Cities rarely have the luxury of being invented. They usually crop up, weed-like, where people, commerce and power converge, creating history as a byproduct. Washington, that swamp thing, turned city-making on its head. It had none of the usual prerequisites when it was conceived two centuries ago. Its setting wasn’t attractive except to mosquitoes and the famously American bug of political compromise (locating the nation’s capital along the Potomac was a Northern deal to win Virginia’s support in financing war debts). But Washington’s designer was convinced of its destiny.

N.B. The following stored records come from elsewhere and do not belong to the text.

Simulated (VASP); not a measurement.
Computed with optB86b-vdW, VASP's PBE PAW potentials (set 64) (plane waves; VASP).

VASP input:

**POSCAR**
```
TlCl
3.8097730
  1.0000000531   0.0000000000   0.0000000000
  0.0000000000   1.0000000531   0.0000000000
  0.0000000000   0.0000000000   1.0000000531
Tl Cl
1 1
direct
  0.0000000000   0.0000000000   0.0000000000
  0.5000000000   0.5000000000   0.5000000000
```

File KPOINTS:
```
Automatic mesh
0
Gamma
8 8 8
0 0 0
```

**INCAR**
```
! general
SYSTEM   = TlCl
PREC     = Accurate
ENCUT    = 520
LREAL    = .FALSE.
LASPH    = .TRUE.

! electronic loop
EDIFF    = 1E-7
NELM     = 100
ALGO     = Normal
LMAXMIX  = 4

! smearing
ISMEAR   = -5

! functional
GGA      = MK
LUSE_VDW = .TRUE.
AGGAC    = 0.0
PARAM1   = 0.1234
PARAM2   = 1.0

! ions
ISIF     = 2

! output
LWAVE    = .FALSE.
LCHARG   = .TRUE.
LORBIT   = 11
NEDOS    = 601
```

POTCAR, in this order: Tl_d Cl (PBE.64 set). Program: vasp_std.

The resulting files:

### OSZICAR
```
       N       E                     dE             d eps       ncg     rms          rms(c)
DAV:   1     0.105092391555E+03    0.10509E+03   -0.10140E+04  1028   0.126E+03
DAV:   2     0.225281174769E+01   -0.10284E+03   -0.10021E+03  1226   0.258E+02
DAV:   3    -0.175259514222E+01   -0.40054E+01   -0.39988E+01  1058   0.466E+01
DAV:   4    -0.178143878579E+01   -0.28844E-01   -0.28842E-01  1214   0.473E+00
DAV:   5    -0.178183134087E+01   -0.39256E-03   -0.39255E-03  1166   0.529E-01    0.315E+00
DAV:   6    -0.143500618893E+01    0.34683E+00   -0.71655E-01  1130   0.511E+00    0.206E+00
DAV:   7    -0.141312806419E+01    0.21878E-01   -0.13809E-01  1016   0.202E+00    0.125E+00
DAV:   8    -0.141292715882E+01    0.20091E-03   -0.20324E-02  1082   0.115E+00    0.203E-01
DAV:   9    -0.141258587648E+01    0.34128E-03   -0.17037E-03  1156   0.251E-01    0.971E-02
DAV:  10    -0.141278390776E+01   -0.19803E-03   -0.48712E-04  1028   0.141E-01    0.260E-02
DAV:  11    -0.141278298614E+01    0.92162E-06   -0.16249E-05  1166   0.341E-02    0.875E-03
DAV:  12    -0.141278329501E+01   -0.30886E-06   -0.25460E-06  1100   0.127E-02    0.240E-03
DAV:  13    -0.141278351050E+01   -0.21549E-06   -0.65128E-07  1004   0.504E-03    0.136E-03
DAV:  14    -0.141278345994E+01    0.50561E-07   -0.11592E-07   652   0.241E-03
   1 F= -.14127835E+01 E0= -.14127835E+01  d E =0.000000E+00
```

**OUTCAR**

To Pierre Charles L’Enfant, a French military engineer who grew up in the palatial pretensions of Versailles, Washington was to be “the capital of a powerful Empire,” its layout a mirror of America’s constitutional principles, its gardens galleries to its inevitable achievements. He designated hundreds of acres for future monuments and memorials to heroes yet unknown. He wasn’t inventing a future. He was predicting it by design.

L’Enfant’s blueprints seduced his employer, George Washington, who always had an imperial streak. For a time the more democratically minded Thomas Jefferson worried that the capital would be “big enough for two emperors, one pope, and the grand lama into the bargain.” That was when 126 people ran the entire federal government. His worries were shunted aside and L’Enfant’s design took shape—the calculated placement of the Capitol and the White House on the city’s two hills, within watchful sight of each other (the Capitol took the higher hill), the reserve for future glory that eventually became the Mall, and the grand avenues, named for the states, radiating spoke-like from the Capitol.

What Tocqueville said of America in 1830 could be said of Washington right about then: it was “a great forest pierced by a large number of straight roads all converging on one point. Once you have found the center, you can see the whole plan at a glance.”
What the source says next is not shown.